This article is from the Australian Property Journal archive
BABCOCK & Brown Japan Property Trust is set to break ties with the failed investment bank.
BJT which holds interests in ¥157.8 billion ($A2.3 billion) of property assets in Japan has finished talks with Babcock & Brown International Pty Ltd to buyout the management rights of the trust held by Babcock & Brown Japan Property Management Limited and the acquisition of the asset management rights of the trust held by Babcock & Brown Co., Ltd.
BJT will buy the lot of $20 million plus the net tangible assets of the respective entities, representing approximately $2.1 million. All payments will be funded using existing cash reserves and retained earnings. BBJPML will ultimately be held through an independent stapled security structure, trading with BJT.
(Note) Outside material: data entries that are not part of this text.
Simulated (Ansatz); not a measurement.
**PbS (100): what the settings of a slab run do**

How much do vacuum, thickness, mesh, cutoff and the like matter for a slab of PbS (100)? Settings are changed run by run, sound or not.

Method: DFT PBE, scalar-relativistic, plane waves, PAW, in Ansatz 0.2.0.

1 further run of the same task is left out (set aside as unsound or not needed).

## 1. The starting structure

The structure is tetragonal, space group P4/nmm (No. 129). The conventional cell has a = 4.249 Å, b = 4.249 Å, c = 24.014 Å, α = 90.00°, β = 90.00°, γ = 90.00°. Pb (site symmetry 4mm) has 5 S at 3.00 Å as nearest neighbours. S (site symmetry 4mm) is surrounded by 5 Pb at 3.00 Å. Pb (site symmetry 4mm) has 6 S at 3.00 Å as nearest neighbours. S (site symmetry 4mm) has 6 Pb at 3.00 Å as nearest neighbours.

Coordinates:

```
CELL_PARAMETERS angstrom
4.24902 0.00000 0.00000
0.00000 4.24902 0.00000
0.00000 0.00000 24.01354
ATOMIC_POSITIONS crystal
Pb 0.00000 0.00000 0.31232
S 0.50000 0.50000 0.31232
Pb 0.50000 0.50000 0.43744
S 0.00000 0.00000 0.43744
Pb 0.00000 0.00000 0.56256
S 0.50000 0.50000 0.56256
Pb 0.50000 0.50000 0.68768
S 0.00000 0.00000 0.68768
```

Meanwhile BBCL (the Japan asset manager of BJT’s property interests) will be acquired by current Japan senior management. An “internalisation” of the Japan Manager by BJT is not possible due to the potential negative Japanese corporate tax impact on unitholders, but an economic interest in the Japan Manager for BJT unitholders has been achieved via a new TK Agreement – a similar structure to that by which BJT currently holds its property interests in Japan.
The trust’s chairman Allan McDonald said the internalisation of the responsible entity, stabilisation of management platforms in both Australia and Japan, the new economic interest BJT will have in the activities of the Japan Manager and the improved fee arrangements will bring important benefits to BJT unitholders.
As part of the restructure, Eric Lucas, currently managing director of BBJPML and a Representative Director of BBCL, will step down as a director of BBJPML and be appointed as senior advisor to the BBJPML board. The continuing directors of BBJPML will be Allan McDonald, Paula Dwyer and John Pettigrew. Lucas will remain representative director of BBCL. Under these arrangements Lucas’s substantial involvement will continue. Lucas will also acquire from BBIPL significant additional BJT units at current market values.
McDonald said the trust has also agreed to prepay accrued deferred Trust and Asset Management performance fees due after June 30 2009. The fee payment of $17.0 million, represents a $7.7 million discount on performance fees, liability for which had already accrued and is contractually payable by BJT to BBIPL after June 2009. The amount paid is discounted by approximately 30% to reflect a prompt settlement discount for the early payment.
“We are pleased to have secured this significant prompt settlement discount on the accrued performance fees owed by BJT in exchange for early payment. The negotiated discount of approximately 30% represents a material saving on the present value of the outstanding fees to the benefit of BJT unitholders,” he added.
The interim distribution paid to BJT unitholders for the six months ended December 31 2008 was 4.0 cents per unit.
BJT currently anticipates that it will have 3.3 cents per unit of distributable cash for the current half year. This position would be affected by the proceeds of any asset sales and the potential restructuring of the hedging contracts.
Finally, McDonald said the name of the trust will be changed in due course to reflect the independence.